Another thing people ask him is “How did you get here” but rather than being an existential question, it’s a cue for ’Hire Car’.
As it happens, much of the material is new with only a few old poems thrown in. But it doesn’t disappoint a devoted crowd, prepared to forgive the occasional meander from what is already a fast-flowing stream of consciousness. And, an audience that’s perfectly prepared to believe that he’s writing for Readers Digest, as well as ‘jingles’ – one for the health education reads “Lydia Lydia / Get rid of your chlamydia / Only an idiot / Would ever consider yer” (the poem renamed from its original title as the “notoriously litigious” Dean Friednam was in the audience).
There’s also one for Campari, as he strives for either a lifetime’s or year’s supply of the product, whichever is the greater.
More unlikely life stories follow – we learn that his big break came from Bernard Manning, who introduced him as “not my cup of tea but you might like him”, and which might explain how he can tell (and get away with) routines about Dale Park and his fantasy of owning a Blue Badge.
A softer target is self-styled saviour of the planet, Bongo, who in JCC’s world has his stetson and sunglasses stolen while he’s addressing the G18 in Canada – with The Hedge unable to recognise his former mate.
Although the new material is welcome, the 90 minutes passes quickly with very little back catalogue explored. Soon, we’re at ‘Beasley Street’, perhaps the highpoint, and then, bizarrely, reworked by Laurence Llewellyn Bowen as it becomes ‘Beasley Boulevard’.

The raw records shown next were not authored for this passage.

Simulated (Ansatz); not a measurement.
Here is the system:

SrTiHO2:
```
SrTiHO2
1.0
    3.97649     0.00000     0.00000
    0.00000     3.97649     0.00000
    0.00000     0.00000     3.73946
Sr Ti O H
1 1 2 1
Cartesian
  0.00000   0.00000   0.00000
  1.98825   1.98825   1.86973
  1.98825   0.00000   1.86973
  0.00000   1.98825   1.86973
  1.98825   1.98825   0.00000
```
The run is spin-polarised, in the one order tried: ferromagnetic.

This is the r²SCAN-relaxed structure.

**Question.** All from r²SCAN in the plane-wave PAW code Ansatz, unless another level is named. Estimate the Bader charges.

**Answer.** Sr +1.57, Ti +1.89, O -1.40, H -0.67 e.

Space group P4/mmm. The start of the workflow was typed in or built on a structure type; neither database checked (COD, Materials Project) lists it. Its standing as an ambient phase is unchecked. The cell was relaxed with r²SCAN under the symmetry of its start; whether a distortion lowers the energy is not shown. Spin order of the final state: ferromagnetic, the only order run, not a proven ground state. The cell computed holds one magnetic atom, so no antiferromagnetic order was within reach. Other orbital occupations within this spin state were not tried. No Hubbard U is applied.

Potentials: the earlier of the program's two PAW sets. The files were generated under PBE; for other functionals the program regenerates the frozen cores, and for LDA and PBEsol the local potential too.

Time for one more before clubnight and of course it’s ‘Evidently Chickentown’, which some of us know as the closing soundtrack to an episode of The Sporanos. Others may dismiss this as yet another tall tale, or perhaps just grant the veteran some poetic licence. Either way, given how Cooper Clarke has rebuilt his career to deliver what is a highly entertaining set, we can afford to cut him some slack.